UBS and Barclays have both been fined more than $1 billion by regulators for manipulating the LIBOR interest rate, a key global benchmark. UBS bankers were caught in emails bragging about the “fu*king humongous deals” they were arranging by gaming LIBOR.
LIBOR rigging could have affected Americans of all stripes, sucking funds from the cities they live in and hurting the pension funds that hold their retirement savings. And as the Wall Street Journal reported, American taxpayers may lose up to $3 billion due to LIBOR rate rigging:
Fannie Mae and Freddie Mac may have lost more than $3 billion as a result of banks’ alleged manipulation of a key interest rate, according to an internal report by a federal watchdog sent to the mortgage companies’ regulator and reviewed by The Wall Street Journal.
The unpublished report urges Fannie and Freddie to consider suing the banks involved in setting the London interbank offered rate, which would add to the mounting legal headaches financial firms such as UBS and Barclays face from cities, insurers, investors and lenders over claims tied to the benchmark rate. [...]
Analysts from the inspector general’s office said in the internal report, dated Oct. 26, that Fannie and Freddie likely lost more than $3 billion on their holdings of more than $1 trillion in mortgage-linked securities, interest-rate swaps, floating-rate bonds and other assets tied to Libor from September 2008 through the second quarter of 2010, which the report says was the height of banks’ alleged false reporting of the interest rate.

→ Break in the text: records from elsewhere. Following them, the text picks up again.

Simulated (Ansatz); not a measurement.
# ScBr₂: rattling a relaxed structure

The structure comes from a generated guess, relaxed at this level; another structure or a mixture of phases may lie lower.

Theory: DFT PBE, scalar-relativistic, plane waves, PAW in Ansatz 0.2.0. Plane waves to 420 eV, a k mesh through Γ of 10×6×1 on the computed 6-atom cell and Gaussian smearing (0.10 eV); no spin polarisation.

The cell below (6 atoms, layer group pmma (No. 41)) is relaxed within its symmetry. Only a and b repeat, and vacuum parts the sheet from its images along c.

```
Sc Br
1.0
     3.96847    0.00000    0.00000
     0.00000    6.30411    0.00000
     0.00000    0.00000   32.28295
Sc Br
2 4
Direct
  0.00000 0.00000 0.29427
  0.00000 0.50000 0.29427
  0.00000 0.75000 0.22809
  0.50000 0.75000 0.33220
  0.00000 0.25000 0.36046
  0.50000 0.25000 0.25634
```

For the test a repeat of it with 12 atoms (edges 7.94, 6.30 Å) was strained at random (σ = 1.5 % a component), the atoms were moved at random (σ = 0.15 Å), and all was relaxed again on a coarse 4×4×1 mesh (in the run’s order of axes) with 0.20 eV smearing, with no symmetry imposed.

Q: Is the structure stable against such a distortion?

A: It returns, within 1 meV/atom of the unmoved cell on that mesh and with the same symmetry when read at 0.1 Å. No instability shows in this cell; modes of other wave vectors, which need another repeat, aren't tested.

As Reuters’ Alison Frankel wrote, “The drive for profits in people like the UBS traders and their brokerage conspirators, as described in the FSA filing, is obviously more powerful than any qualms about morality or fear of being found out. That’s why moaning about Dodd-Frank whistle-blowers or duplicative actions against the banks rings hollow.” Federal regulators, including Treasury Secretary Tim Geithner (then president of the Federal Reserve Bank of New York), reportedly knew about LIBOR rate rigging as far back as 2008.